Election pollsters put their methods to the test – and turnout is the key

Let’s find out. EPA/Andy Rain

Trust in election forecasting is probably as low as it has been since 1948, when political polling suffered possibly its worst ever humiliation. In that year’s US presidential election, the 8-1 underdog Harry Truman defied all predictions to defeat his Republican challenger, Thomas Dewey. “Dewey Defeats Truman” screamed the now-infamous newspaper headline printed before the actual votes were counted.

The methods used to forecast elections have multiplied since then – and grown more sophisticated. Besides opinion polls, forecasters use statistical models, some of which weight polls by past performance and which might allow for such things as late tactical vote switching or a late vote swing to the incumbent candidate or party. Increasingly popular also in the past 20 years or so has been the use of betting markets and prediction markets to capture the state of the race. So too is the idea of combining forecasts derived from different forecasting methodologies to produce one aggregated forecast.

Until 2015, the conventional wisdom was that all these techniques were – leaving aside rare exceptions, such as the UK’s 1992 general election – part of a golden age of election forecasting. The question wasn’t whether polls, prediction and betting markets, and forecasting models were good – but which was the best of a good bunch.

In attempting to answer this question, I was fortunate enough to gain access to data on every trade made in the two leading betting/prediction exchanges in the world over hundreds of separate state and national elections spanning a period of almost a decade.

By applying state-of-the-art econometric analysis to this data, my co-author James Reade and I were able to establish that the betting/prediction markets outperformed or matched other forecasting methodologies on key metrics. Still, polls turned out to be quite good as well, especially when known biases were eliminated from the raw published figures.

Missing the mark

Then there came the polling debacle that was the UK’s 2015 general election. From the dissolution of parliament on March 30 right up until the very eve of the election, held on May 7, scarcely any polls had the Conservative and Labour parties separated by more than three or four percentage points. The great majority had the parties within a point or two of each other, and in no consistent direction. The prospect of a hung parliament appeared very strong.

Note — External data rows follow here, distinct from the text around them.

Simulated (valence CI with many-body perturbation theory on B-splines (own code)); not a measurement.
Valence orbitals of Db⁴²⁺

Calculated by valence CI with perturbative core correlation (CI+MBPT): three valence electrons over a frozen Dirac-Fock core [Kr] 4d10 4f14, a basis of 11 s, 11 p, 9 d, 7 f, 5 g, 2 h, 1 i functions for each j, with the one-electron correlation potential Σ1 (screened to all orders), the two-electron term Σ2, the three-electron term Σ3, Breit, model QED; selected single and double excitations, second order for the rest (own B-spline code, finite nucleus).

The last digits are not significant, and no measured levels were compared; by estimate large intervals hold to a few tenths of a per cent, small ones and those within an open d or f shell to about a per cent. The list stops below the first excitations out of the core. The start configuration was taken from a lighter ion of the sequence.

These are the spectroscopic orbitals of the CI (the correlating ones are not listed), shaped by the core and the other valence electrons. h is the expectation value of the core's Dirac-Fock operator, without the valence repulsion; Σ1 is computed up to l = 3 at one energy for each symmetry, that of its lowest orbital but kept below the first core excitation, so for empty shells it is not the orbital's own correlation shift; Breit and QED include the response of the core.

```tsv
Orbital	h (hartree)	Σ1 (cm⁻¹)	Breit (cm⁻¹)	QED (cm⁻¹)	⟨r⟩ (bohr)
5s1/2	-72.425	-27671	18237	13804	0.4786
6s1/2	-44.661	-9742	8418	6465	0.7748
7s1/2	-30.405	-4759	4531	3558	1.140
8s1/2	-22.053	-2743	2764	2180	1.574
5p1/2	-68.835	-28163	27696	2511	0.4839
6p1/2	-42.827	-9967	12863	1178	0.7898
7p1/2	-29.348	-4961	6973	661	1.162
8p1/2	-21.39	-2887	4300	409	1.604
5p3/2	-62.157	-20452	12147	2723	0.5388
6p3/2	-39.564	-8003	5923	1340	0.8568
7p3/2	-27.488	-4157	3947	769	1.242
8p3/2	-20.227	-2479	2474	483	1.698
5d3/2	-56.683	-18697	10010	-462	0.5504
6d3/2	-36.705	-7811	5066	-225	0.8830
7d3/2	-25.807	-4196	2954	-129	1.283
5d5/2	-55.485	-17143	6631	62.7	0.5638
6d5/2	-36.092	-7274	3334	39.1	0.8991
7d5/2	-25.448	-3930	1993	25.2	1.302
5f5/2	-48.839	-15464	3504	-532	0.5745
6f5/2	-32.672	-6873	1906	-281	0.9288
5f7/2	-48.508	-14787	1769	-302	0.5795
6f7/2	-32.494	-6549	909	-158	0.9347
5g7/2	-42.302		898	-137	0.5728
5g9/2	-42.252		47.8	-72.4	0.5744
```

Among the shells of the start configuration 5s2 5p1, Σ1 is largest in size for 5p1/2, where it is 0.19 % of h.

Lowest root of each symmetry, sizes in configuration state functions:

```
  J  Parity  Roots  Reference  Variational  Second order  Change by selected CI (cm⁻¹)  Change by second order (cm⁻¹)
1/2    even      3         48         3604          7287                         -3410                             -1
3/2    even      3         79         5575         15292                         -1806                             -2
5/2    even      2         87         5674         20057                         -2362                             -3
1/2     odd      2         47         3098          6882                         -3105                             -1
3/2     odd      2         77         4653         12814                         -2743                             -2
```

Sophisticated forecasting models based on the polls concurred, as did the betting markets – but in the end, the Conservatives came out more than six points ahead of Labour.

The poll that shocked a nation: election night, 2015. David Holt via Flickr, CC BY-SA

Numerous theories emerged trying to explain the reason for the discrepancy between the results and polls, with some focus on who actually turned out to vote. The conventional wisdom today is that those who were polled were not representative – notably the Labour-supporting younger people captured in the polls were far more likely to vote than younger Labour-supporting people in general.

As a result, turnout among Labour supporters was overestimated relative to that among Conservative supporters. “Lazy young Labour” voters, it seems, left the election in the hands of “motivated old Tories”.

Showing up

This issue of unexpected levels of turnout by certain demographics has since been used to explain the outcome of both the Brexit vote and the election of Donald Trump. In both cases, pollsters called it wrong by underestimating turnout among various groups – in particular less-educated voters, who usually turn out in relatively low numbers but who proved decisive in terms of Brexit and Trump support. This surge of votes by those who usually don’t vote was unexpected – and ultimately decisive.

So what about the present election? Have the lessons been learned? How much confidence can we have in the current forecasts?

Well turned-out. PA/Chris Radburn

This time, there’s noticeably less consensus among the various polls, in large part because different pollsters are using very different models to predict turnout. Depending on the assumptions pollsters apply, raw data can yield very different results.

Some pollsters will be adjusting stated voting intentions to align with the actual turnout seen among various demographics in 2015. Others will be reluctant to assume that relative turnout is likely to hold so steady – after all, the turnout gap between voters under 25 and those over 65 was only 23% at the 2010 election, but widened to 35% in 2015.

If pollsters could know how many in each age group will vote, they would be much more confident of forming an accurate estimate of the state of the race. The pollsters who assume that younger voters will turn out in relatively greater force than in 2015 are more likely to project a good vote share for Labour relative to the Conservatives, and vice-versa.

On June 9, we will have a much better idea of these turnout figures – but we should also have the full results, so they won’t matter. Except, of course, for pollsters hoping to improve their methods for next time.